Can we check whether a Cantor set is self-similar or not? Given a Cantor set $C$ on the real line, do we have some ways to determine whether it is self-similar or not? In particular, how can we check that $C$ is not self-similar?
Edited:

Definition: Let $\{f_i\}_i$ be a family of contraction maps, i.e. $|f_i(x)−f_i(y)|=r_i|x−y|$ where $0<r_i<1$. $C$ is self-similar if there are such maps so that $E=\bigcup_i f_i(E)$.
To make things concrete, we may consider the following central Cantor set as an example.
 Suppose $r_k = \frac{1}{k+2}$ for $k \geq 1$. Let $I_e = [0,1], I_0 = [0, r_1], I_1 = [1-r_1 , 1]$. For each $k \geq 1$, $w \in \{0,1\}^k$, let $I_w$ be a subinterval at level $k$. We take $I_{w1} , I_{w2}$ to be two subintervals of $I_w$ placed on the left and right with lengths $$|I_{w1}| = |I_{w2}| = |I_w| \cdot r_{k+1} . $$ 
Then $C= \bigcap_{k=1}^\infty \bigcup_{w \in \{0,1 \}^k} I_w$ is a Cantor set. Is it not self-similar?
 A: First of all, self-similar sets are not necessarily topological Cantor sets. For example, closed intervals are self-similar, as it is easy to check. However, if we assume (using your notation) that the pieces $f_i(E)$ are pairwise disjoint, then $E$ is a Cantor set. This is known as the strong separation condition. When dealing with self-similar sets, a weaker separation that is often used and assumed is the open set condition: there exists a nonempty open set $U$ such that $f_i(U)\subset U$ and $f_i(U)$ are pairwise disjoint. Closed intervals are self-similar sets under the open set condition, so the open set condition is not enough to guarantee a self-similar set is a Cantor set.
In general, there isn't a simple way to determine whether a given compact set (Cantor or not) is self-similar. However, self-similar sets are more regular than arbitrary compact sets. For example:


*

*Different concepts of fractal dimension such as Hausdorff and box-counting (Minkowski) dimension coincide for arbitrary self-similar sets.

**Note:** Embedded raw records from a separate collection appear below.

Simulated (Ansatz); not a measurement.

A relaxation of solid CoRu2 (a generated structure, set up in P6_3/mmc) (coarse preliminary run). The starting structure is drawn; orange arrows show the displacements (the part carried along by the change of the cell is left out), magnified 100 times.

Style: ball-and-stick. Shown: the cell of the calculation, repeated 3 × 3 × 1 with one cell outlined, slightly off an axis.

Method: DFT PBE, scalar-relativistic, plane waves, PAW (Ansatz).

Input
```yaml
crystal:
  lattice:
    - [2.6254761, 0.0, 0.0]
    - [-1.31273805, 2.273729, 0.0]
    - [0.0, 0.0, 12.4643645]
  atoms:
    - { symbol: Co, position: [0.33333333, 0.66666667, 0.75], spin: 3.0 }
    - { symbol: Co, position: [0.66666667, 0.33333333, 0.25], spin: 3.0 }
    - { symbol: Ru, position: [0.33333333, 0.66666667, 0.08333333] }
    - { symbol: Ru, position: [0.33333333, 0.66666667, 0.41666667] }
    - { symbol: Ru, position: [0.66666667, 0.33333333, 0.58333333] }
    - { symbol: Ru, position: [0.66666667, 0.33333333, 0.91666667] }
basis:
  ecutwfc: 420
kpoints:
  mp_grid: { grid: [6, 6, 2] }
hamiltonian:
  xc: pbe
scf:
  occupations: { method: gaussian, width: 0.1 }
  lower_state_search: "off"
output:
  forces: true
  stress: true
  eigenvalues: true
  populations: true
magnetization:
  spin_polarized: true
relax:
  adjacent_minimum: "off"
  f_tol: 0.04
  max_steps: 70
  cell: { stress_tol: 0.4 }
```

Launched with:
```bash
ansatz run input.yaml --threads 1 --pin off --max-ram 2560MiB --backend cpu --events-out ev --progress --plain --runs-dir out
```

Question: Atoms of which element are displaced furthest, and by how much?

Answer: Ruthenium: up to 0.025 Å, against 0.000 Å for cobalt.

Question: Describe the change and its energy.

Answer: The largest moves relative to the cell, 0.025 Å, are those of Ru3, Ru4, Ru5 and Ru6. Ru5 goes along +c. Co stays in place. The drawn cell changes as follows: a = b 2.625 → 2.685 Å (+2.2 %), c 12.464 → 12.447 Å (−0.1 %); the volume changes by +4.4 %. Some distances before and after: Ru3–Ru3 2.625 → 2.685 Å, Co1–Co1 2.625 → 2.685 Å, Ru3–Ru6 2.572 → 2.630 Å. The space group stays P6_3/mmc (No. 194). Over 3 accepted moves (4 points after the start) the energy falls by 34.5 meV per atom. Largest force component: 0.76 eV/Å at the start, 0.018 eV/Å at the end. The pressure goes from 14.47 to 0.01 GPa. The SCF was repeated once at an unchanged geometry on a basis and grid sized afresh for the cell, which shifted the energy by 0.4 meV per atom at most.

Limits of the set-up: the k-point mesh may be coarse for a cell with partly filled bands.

*If a self-similar set $E$ is not a point, then it has strictly positive Hausdorff dimension. This can be seen as follows: after reordering, let $f_1, f_2$ be two of the maps generating $E$ with distinct fixed points (if all the maps have the same fixed point, then $E$ equals that fixed point). Let $F$ be the self-similar set corresponding to the maps $f_1^n, f_2^n$, where $n$ is large enough that $f_1^n(I)$ and $f_2^n(I)$ are disjoint intervals, where $I$ is the closed interval joining the fixed points of $f_1, f_2$. Then $F$ is a self-similar set with the strong separation condition, for which there is a well-known formula for the Hausdorff dimension which is always strictly positive (this can also be checked directly for $F$), and $F\subset E$.

*Under the open set condition (but not in general) self-similar sets have positive and finite Hausdorff measure in their dimension.
The particular set $C$ defined in the question has Hausdorff dimension $0$. This can be seen by using the natural covers by sets $I_w, w\in\{0,1\}^k$, and is essentially a consequence of the fact that $r_k\to 0$, so that the relative size of intervals of generation $k+1$ inside intervals of generation $k$ tends to $0$. Since $C$ is not a point, by 2. above, $C$ cannot be self-similar.